With OutKast’s 40-festival tour drawing to an end, it’s perfect timing for Williams time capsule. He’s even holding out hope that his DF Pyramid might make a surprise landing onstage during next week’s three OutKast #ATLast shows at Atlanta’s Centennial Park.

But the idea was sparked before the twentieth-anniversary reunion became a reality.

“I came up with the concept before they even announced the tour,” he says. “I guess I’m moving a lot in my subconscious because I’m not really keeping track with where these ideas are coming from.”

That off-handed admission opens a window into the mind of the longtime contributor to the city’s fertile arts and music scene. Over the last decade, the Fayetteville, N.C. native has honed a local identity — through solo shows and his long-running WWAF art battle collaborations LINKS — as clever as his “Occasional Superstar” tag.

Like most of his creative musings, he traces the seeds of his latest invention back to his favorite TV show, the History Channel’s “Ancient Aliens.”

"I was watching it and there was this segment on pyramids. They were saying the pyramids were probably created by aliens because of all of the mathematics that went into making it," he says. “For some reason, the Dungeon Family occurred to me at that moment because of the way they take bits and pieces of things and mix it together. They have black righteousness and then they add some funk shit, then they have some street shit…. It’s a very American way of doing things.”

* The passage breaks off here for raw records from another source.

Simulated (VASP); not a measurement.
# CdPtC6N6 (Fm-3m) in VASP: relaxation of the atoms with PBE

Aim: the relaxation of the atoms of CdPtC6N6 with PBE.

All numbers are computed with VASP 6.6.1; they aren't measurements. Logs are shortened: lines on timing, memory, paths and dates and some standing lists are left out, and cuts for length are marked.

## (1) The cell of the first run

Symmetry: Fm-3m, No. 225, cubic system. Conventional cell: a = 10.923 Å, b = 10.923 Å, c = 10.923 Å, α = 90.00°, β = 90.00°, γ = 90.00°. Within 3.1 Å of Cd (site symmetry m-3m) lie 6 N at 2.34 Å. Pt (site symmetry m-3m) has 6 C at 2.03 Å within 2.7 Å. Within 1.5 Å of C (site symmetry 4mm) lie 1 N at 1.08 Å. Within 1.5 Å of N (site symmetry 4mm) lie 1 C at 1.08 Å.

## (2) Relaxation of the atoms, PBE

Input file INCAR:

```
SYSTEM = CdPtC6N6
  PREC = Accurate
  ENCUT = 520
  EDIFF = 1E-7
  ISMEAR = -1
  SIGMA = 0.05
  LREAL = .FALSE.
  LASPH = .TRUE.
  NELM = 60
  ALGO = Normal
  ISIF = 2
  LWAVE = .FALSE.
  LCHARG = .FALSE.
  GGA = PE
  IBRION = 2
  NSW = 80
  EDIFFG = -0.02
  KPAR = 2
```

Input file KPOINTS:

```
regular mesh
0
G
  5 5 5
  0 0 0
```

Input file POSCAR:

That same crossbreed is reflected in Williams’ aesthetic influences that range from hip-hop to Norman Rockwell to Italian renaissance.

“I feel like American music is that combination of African and European cross-section,” he says. “By African, I mean the pyramids and the precision of that, with the European beauty of execution. They were really good technical painters and I’ve always been drawn to that. So I’m just putting the two together.”

Williams’ eight-foot-tall DF pyramid will consist of four sides with a 12-foot-base, featuring respective portraits of Andre 3000, Big Boi, and the Goodie Mob on three sides. The fourth side will feature laser-cut hieroglyphics from a font he custom designed. Along the base will be portraits of the rest of the Dungeon Family members, including Organized Noize, Big Rube, Cool Breeze, Witchdoctor, and Backbone. He’s even received input from DF founder Rico Wade and member Backbone.

He’s using Michelangelo’s Sistine Chapel as aesthetic inspiration for portraits that portray the members of DF as angelic figures floating in the sky.

“I don’t think people understand how funky it’s going to be when it’s done. It’s going to be immaculate,” he says. “I want it to be something where if you went to the Lourve in Paris you’d say, ‘I could see this being in there.’”

It’s not the first time he’s used the Dungeon Family as a muse. About a decade ago, Williams illustrated the cover for DJ Jamad's classic Afromentals mixtape of OutKast remixes titled "Outskirts." In fact, his portraits of Big and Dre inspired Jamad’s song selection and mix, he says.

He’s working to infuse that same sense of camaraderie into the design of the pyramid. It’s the first step in Williams’ plan to produce similar hip-hop themed monuments across the country. Over the next decade, he envisions everything from a Biggie and Tupac pyramid to an ancient Olmec head of Kanye West in Chicago.

The DF pyramid, which will be constructed out of wood, will be sold after its time on the Beltline. At that point, everyone who invested into the pyramid scheme will have the opportunity to get a return on their investment via a custom-designed Dungeon Family check, which they’ll be free to cash or frame as a tribute, Williams says.

It’s a way of “involving yourself in the journey of this project,” he adds. “I think that also relates to the family vibe of the Dungeon Family. You just felt like they were all related. They way they operated always felt like there was a lot of love between them.”

After the pyramid gets a preview at Art Beats + Lyrics on Oct. 3, it will be installed along the West End portion of the Beltline. Williams hopes the pyramid will ultimately serve as an artifact with cultural and spiritual resonance. “History is changing right in front of us,” he says. “Archaeologists are finding a lot of things that we didn’t know. A lot of things that we thought were fantasy are turning out to be true. So it’s an interesting time to be paying attention to all of that.”